Every day you see simplistic sentences attempting to reveal the very truths of life. As a writer, these gems are quite rare in the mines of ink and paper. These lines of ink and digital marks dot the Facebook feed in a dissembled philosophical essay of lost quotes and motivational wishes. I try to appreciate all the positive morsels singing down my newsfeed, but those words tend to be stronger tied in with personal experience or with a direct physical interaction. Whenever I read them in my head, through my own voice echoing among the honeycomb of my mind, I try to figure who is actually talking to me. Is it the quote itself, or the voice of the person who is posting it? There seems to be a lost connection between the two, like a bit of hope was left out to dry in a Meme or quote’s shallow font. The delivery of the hallowed sentence seems to be diluted by the endless blocks of images and renegade language. The heart can only beat with a body to power.
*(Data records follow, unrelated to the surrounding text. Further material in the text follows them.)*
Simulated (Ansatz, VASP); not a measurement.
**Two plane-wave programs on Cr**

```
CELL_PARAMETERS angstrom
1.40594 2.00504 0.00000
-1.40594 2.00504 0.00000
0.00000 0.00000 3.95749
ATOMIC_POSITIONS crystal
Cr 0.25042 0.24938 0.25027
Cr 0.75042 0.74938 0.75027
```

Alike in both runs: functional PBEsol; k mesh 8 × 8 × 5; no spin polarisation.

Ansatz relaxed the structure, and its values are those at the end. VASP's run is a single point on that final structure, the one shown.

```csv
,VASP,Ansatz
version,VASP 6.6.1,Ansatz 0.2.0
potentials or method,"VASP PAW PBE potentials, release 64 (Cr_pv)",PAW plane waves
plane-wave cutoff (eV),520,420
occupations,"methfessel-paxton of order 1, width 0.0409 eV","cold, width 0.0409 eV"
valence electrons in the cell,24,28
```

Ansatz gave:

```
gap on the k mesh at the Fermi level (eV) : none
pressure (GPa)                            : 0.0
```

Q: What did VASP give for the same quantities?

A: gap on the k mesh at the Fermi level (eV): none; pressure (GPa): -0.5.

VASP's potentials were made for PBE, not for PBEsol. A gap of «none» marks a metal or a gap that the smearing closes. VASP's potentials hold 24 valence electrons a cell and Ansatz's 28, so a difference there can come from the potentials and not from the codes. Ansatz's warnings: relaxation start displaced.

Clearly, I’m slightly uncomfortable creating a sentence like this myself, or else I wouldn’t spend an entire paragraph demonizing their modern mode of transport. I want to respect sentences like this, and I even have one of my own I’d like to share. I just don’t want it to be separated from the herd of everything else I wrote, like a calf for a hyena to pick-off. I feel really excited about us modern writers trying to deliver quality content in seven seconds or less. Most people say the modern attention span is a sign of the apocalypse, but I think people are just bored of seeing the same plot and narrative spawned in front of their eyes.
Recently, at my first reading as writer-in-residence at the Robbin Gallery here in Minnesota, I read a bunch of nonfiction to explain my fiction. My fiction clearly bored some of the listeners, along with me reading it. When I read my nonfiction aloud I felt like I was being myself. People have been telling me to write nonfiction my entire life, ever since I started writing ten years ago. I’ve always thought fictional monsters were the best, it was a style I had been drawn too since I was a child. I’ve been using monsters to lie about my emotions and interests for years. It was easier using fiction to lie, as opposed to using truth to make everyone uncomfortable.
I was more interested in making other people comfortable, instead of myself, a paradox that destroyed me for the majority of my life.
The sheer volume of people who have told me to write nonfiction is astounding. My family, fiance, friends, teachers, students, writers, drawers, artists, random people at parties and readings, and of course a variety of intoxicated strangers at local bars, are all people who have encouraged me to write about my life. My thesis adviser at the U of M Julie Schumacher would interrupt me as I talked about monsters and magical worlds with sentences like, “you should really just write about your dog.” I hated her for it. Writing about what was occurring in my life seemed ridiculous and trivial. Nothing exciting ever occurred within my own life. I dismissed her comment for six years the best I could, but it subconsciously laid an egg in my membrane. Now, wherever she is wandering in the dense and ego-tripping world of academia, she can know she was right.
My work has echoed these opinions as well. My most popular novel by far The Greenland Diaries, is actually a hybrid between fiction and nonfiction. I basically took my life, and injected monsters into it. I transplanted my own mindset into the character, and everything what the protagonist does in response to the Unnamed I would probably do. My apocalyptic, survivalist novel has a fair amount of nonfiction filling in the blanks between monsters, drums, and plants worming there way through the pavement. Just because I’m going to focus chiefly on nonfiction does not mean I’ll abandon all of my fiction projects. The Greenland Diaries sequels will still be released in the next few months and I’ll continue that series to its endpoint over the next three years.
I’m not going to lie, having everyone tell me to write nonfiction after having dedicated my life to fiction has caused a mild existential crisis to occur. What can I do though? As a writer, I care about my audience because I want one. You’re told to be yourself as writer, but sometimes you don’t always know what’s best for yourself. For the last ten years of my writing life, I’ve been refusing to write what I know because I didn’t think I knew anything. The more I share about my past, even in the most mundane conversations, the more people appreciate my life. How do you cope with this change? I guess the best thing for me to do is give it a shot, and hope people are right. This brings me back to my first paragraphs about quotes and pearls-of-wisdom. I’ve got one through this whole transcendental quandary. I’ve waited till the end of my post to share it so there can be some actual conception about it.
The good parts of the world will teach you who you are. The bad parts of the world will try and change it.